The question is, essentially, are those who incurred the debts going to repay them? Or is more tax to be taken from the lenders and redistributed to the erstwhile borrowers?

Look at what John Maynard Keynes said, one of the truly great intelligences and economists of the last century.

“Thus inflation is unjust and deflation is inexpedient. Of the two perhaps deflation is, if we rule out exaggerated inflations such as that of Germany, the worse; because it is worse, in an impoverished world, to provoke unemployment than to disappoint the rentier. But it is necessary that we should weigh one evil against the other. It is easier to agree that both are evils to be shunned. The individualistic capitalism of today, precisely because it entrusts saving to the individual investor and production to the individual employer, presumes a stable measuring-rod of value, and cannot be efficient - perhaps cannot survive - without one.” [Quoted from Essays in Persuasion, p. 75 - Social consequences of the changes in the value of money, 1923]

Thus, taking the approach of Keynes, which I fully embrace:

If the damage to the weak is likely to be great, then it is the rentiers who must take the greater strain.

This is, essentially, a political judgement and decision.
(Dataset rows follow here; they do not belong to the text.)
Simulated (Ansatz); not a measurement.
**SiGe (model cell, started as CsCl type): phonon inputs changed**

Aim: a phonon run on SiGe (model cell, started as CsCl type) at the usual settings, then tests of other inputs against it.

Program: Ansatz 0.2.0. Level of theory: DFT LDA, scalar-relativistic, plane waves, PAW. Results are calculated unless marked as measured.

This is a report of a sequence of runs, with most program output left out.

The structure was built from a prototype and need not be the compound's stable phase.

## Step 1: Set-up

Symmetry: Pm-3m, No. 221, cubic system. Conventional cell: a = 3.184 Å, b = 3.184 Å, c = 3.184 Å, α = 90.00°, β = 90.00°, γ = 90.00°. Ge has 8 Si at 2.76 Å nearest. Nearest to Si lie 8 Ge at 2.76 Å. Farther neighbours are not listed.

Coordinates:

What is at issue here is how much strain is to be put on those who took the cocaine loans from the slick willies in the banks and in the city. Thus, who you bail out is a matter of where you place the ‘blame’ - with the dope peddler - the ‘slick willies’, or with the under-educated addicts.

It is important to limit [credit] addiction, but that requires far better economic education from the schools upwards.

The place of banks is not to get fools hooked, and then to exploit them to the point of destroying lives. But neither is it the banks’ role to socialisticly rule lives, by refusing loans to the deserving poor. It is the job of the banks to do risk assessments. And it is not the job of the government to stop the intellectually impoverished from making errors from which they may be expected to learn.

the impact on banks

If the cocaine addict, that is the ones who took the loans cannot, or will not, pay them back to the banks, then the banks will be less able to pay out to their depositors, and banks will go under.

As banks borrow from one another, if a bank cannot pay back to another bank, then cascades of bank failures can occur. This is known as systemic risk.

Remember that the money system is owned by the government. The government are monopoly producers of money. Thus, the banks are the subservient retailers in the system (for much more detail see the mechanics of inflation).

What is called a ‘bail-out’ is, in fact, a matter of choice. It is quite possible to allow all the weaklings, banks and depositors, to lose out. No money has disappeared, the money is merely in hands other than those who were expecting debts to be repaid, or deposits to be available.

A bail-out involves the government replacing the unpaid debts or deposits from the only source governments have - taxation; that is, by direct taxation, or through inflation. Those who did not repay their debts, effectively walk away, or are sanctioned in some manner by losing their credit rantings or, in some cases, by criminal changes of fraud. It is, of course, often extremely difficult to distinguish fraud from stupidity and from irresponsibility.